The difference between those who find a way to not just survive, but actually go on to thrive and flourish has to do with grit. We have previously looked at what grit is and the need to have more grit.

We’ve also attempted to explain the difference grit can make. That’s all well and good. But how do you actually develop girt?

Here are 7 simple ways that the research in psychology says leads to grit. They are simple, but they are not simplistic :

1. Ask yourself, ‘What endlessly fascinates me?’
If you could think of one thing you could keep on doing and never get bored with what would that be? If you are struggling to come up with anything, maybe go back to your teenage years and think about what was a hobby or interest that fascinated you. We talked about this with the concept of flow and asked the question,“Do you ever get involved in something so deeply that nothing else seems to matter and you lose track of time?” When you are in flow there are 7 specific conditions you experience (see here). Passion begins with intrinsically enjoying what you do.

For me when I look back I have always been endlessly fascinated by people, understanding them and getting to know what makes them tick. That has progressed into my chosen field of psychiatry, which is all about understanding people in as full a way as a possible -body, mind and spirit. It’s also grown into the podcasting opportunities that I have had in interviewing such a variety of people. I can also see a connection with my faith as part of a never-ending life journey in getting to know God better through Biblical scripture and life experiences. I’ve summarised it for myself by saying I am endlessly fascinated by the 3Rs – reading, reflecting and relating. That’s me, but what about you? You can’t develop grit if you don’t have something that endlessly fascinates you. So what endlessly fascinates you?

2. Can you view frustrations as a necessary part of the process?
Nobody likes frustrations. We all get upset when setbacks and unexpected problems arise. But one form of perseverance is the daily discipline of seeking to do things better than we did the day before.  And to do that means making lots of mistakes. The person with grit is able to pick themselves up again with no self-reproach and  will simply just try again. ( 9 Ways To Look At Your Failures With The Eyes Of Faith).

“When you look at people practicing, you find they make tons and tons of mistakes,” says psychologist Angela Duckworth. “It’s by making those mistakes that you get better. Making mistakes and failing are normal—in fact, they’re necessary.” By reframing how you view mistakes, Duckworth says you can increase your grittiness. “Negative feelings are typical of learning, and you shouldn’t feel like you’re stupid when you’re frustrated doing something,” she says. “You might say to yourself, ‘I can’t do this,’ but you should say, ‘That’s great.’ That means you really have the potential to learn something there.” Its the difference between  a fixed mindset and a growth mindset. (See Never Or Not Yet?)

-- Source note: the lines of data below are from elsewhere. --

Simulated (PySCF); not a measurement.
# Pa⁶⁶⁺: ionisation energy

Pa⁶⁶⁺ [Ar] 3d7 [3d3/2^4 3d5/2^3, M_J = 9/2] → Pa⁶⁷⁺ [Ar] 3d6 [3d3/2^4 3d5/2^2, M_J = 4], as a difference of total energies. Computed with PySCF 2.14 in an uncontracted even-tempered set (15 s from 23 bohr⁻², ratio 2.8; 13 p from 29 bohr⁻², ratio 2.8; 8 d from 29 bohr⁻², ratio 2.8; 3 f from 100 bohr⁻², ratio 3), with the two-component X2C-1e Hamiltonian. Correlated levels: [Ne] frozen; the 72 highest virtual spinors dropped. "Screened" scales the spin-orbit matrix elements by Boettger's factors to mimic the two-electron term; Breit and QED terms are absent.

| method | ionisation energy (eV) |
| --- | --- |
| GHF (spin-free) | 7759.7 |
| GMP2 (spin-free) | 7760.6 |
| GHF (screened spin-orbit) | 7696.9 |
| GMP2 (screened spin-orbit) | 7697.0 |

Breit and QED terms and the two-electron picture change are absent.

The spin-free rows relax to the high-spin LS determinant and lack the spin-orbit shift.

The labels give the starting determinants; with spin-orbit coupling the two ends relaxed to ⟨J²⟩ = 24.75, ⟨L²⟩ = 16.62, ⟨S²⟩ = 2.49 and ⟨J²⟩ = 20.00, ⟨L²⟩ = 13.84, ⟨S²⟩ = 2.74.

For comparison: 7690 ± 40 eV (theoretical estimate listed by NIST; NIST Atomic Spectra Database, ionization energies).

3. Can you find a greater purpose in what you are doing?
By purpose we mean the intention to contribute to the well being of others. Are you able to find a big enough why to what you are doing? The bigger and more meaningful that purpose then the more reasons you can then find for persevering on in spite of setbacks. (See Why The Best Way To Start This Year Is With The Question Why)

4. Do you have hope that you can change and grow?
We’ve talked about how important hope is to even life itself. When attempting a task and failing it is critical to adopt a growth mindset that sees the setback as a stepping stone to future achievement.

With those four in place here are practical suggestions from Thaler and Koval as to what develops grit:

5. Become an over-preparer.
One of the major findings from all the research on grit is that talent is over-rated. The two equations for developing ultimate success in any area of life are:

Talent x Effort = Skill
Skill x Effort = achievement.

In effect what the psychological research shows is that talent is only the first step. If you are hungry enough and willing to go the extra mile then the likelihood of you achieving is greater than someone who is naturally talented. Of course I am not saying something extreme such as if you are not good at football and you try very hard then you can eventually become a premiership football player! It is the combination of loving and being fascinated by something with some raw talent that is then multiplied by effort many times over.

6. Step off the edge.
That is not an excuse to do something that puts your life in danger. Rather its the realisation that conditions will never be perfect before I step out. It is the willingness to have the courage to do something maybe for the first time. (Also see 5 Simple Steps To Finding Courage To Make A Tough Call)

7 Go the extra 30 minutes.
Here is how Thaler and Koval put it. “You’d be surprised at the edge you can develop by applying yourself for an extra half hour on something – a goal, a skill, a job. Pick the time of day when you are most productive (early morning, after a jog, or in the quiet of a Sunday evening) and instead of watching a sitcom, devote yourself to whatever ‘it’ might be. A half hour each day adds up to 180 hours of extra practice a year!”

What do you need to develop more grit in your life?